Warning: you are entering a minefield in which judicial sense and nonsense equally risk being blown up. Our courts have never really faced, let alone solved, the unstable dynamics of lawful authority, of illegitimate usurpation of power, and where you, the little man and woman, stand between the rock and the hard place.

The criminal courts have had some occasions to deal with these issues, and have, in my view, determined them grotesquely. But it had to be a constitutional judge who came to the rescue with the most hallucinating of solutions. If a police officer, his doctrine goes, orders you to take a flying leap over the Barrakka lift, your obedience must be instant and unquestioning, otherwise you commit the criminal offence of disobeying police orders. Being in a bountiful mood, the judge reserved in your favour the right to challenge the legality of that order in court, but only once you have obeyed and lie smashed in the ditch below.

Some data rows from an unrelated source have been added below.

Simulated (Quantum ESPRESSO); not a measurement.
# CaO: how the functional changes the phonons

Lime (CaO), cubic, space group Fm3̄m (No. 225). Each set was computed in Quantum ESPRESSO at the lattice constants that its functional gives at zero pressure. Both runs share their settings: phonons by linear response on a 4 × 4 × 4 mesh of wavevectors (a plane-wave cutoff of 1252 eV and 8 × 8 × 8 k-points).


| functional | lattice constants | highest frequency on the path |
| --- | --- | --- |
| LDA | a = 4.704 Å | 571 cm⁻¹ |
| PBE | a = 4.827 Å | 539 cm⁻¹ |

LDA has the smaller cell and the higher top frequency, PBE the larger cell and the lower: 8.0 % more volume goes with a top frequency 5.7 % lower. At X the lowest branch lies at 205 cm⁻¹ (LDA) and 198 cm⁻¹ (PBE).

The issues here should be simple ones: is it always a criminal offence to disobey police orders? Should one distinguish bet­ween lawful orders and unlawful orders? What makes an order legitimate?

There is only one judgment by a constitutional judge that answers these questions, and that answer is blood-curdlingly appalling. I want this superb jewel to shine eternally: “The honourable Court of Criminal Appeal held, in 1908, that, even in the case of an unlawful order of the police, the citizen must suffer the injustice and obey, saving (later) action against its intrinsic injustice, and this is expected to ensure that a democratic State does not degenerate into anarchy.”

Now the world could be roughly divided into two: democratic States and police States. Before the constitutional judge made this historic pronouncement, I was inclined to believe that the unquestioning submission to the will of the police was the hallmark of the police State. Thanks to the amazing grace of the constitutional judge of Malta – I was blind but now I see – it is exactly the other way round. Unqualified capitulation to police orders, Mr Clueless, is the very essence of democracy. How would we dumbasses have ever learnt what the crux of democracy is, without enlightenment from our constitutional judges?

Thankfully, this judgment was reversed by the full Constitutional Court, but for reasons unconnected with this calamitous bestiality. This 50-carat jewel blazes forever undimmed.

The criminal code deals with this issue twice: it criminalises whoever disobeys the lawful orders of any authority or any person entrusted with a public service. And it mirrors this in another provision: any police officer may proceed to the arrest of any person who disobeys his lawful orders. Note the precise wording of the law: what you are not allowed to disobey are ‘lawful orders’, not ‘orders from a lawful autho­rity’. U m’hux xorta? Eminently reasonable powers, heralded by an eminently reasonable code, interpreted by eminently brownnoser judges.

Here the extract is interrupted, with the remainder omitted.